Wednesday, February 29, 2012

Still learning

Today was a bad day.  I'm normally not one of those people who can jump out of bed and start my day.  I wake up grumpy and that is all.  So, I figured out a long time ago that I could wake up an hour before anyone, take my shower, watch the news and enjoy my cup of coffee, then I could be grumpy in peace and when it became time to wake up the rest of my family, I'd be in a better mood and we wouldn't start the day on the wrong foot.  Not today though.  I woke up, took a shower, poured a cup of coffee and turned on the news (see I had good intentions) but then I went back to sleep.  So, I was grumpy when I woke up the kids to get ready.  Then the baby (who's not really a baby anymore but I still call her one) kept climbing out of the bathtub and every time I picked her up it hurt my wrist, so I huffed into my room and slammed the door, John jumped out of bed and yelled "what the hell is wrong with you!!!"  After we shouted some mean things at each other, he went back to bed and I went about getting the kids ready.

Now, we're a DD couple, so I should have been spanked, but instead we went back into our old routine of arguing instead.  After he woke up later to take me to the doctor's, he held me and told me he was sorry he yelled.  Since he was just as out of line as I was then he wasn't going to punish me this time but the next time he wouldn't yell, just drag me (not literally, he would never actually drag me anywhere) out to the garage and take care of it right then.

I am relieved he took the time to think about it and come up with what he felt was a fair decision.  I relieved I didn't get punished for this even though I deserved it.  I really wish I didn't go off the handle and get angry this morning and I hate that I caused John to get mad also.

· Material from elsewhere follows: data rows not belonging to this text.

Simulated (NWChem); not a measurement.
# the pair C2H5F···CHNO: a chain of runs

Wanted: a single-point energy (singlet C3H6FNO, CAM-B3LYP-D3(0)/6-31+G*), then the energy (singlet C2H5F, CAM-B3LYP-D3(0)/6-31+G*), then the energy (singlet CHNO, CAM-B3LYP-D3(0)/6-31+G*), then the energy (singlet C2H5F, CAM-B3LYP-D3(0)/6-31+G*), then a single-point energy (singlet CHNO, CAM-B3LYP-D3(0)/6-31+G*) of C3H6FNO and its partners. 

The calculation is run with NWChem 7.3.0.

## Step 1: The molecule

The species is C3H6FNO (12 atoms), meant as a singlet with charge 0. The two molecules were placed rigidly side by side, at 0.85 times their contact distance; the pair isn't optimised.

Adjusting to these new roles is not easy.  I really want to be submissive, I want to give my husband the respect he deserves, but I'm just not good at it and old habits die hard.  This is hard.  I'm not trying to disobey him, I'm not trying to disrespect him, I'm not trying to test him to see if he's serious and will punish me.  I just am hot tempered and sometimes short sighted.  I think over time and through perseverance from both of us, we'll figure out this whole new dynamic for our marriage, but right now, I think we're both struggling.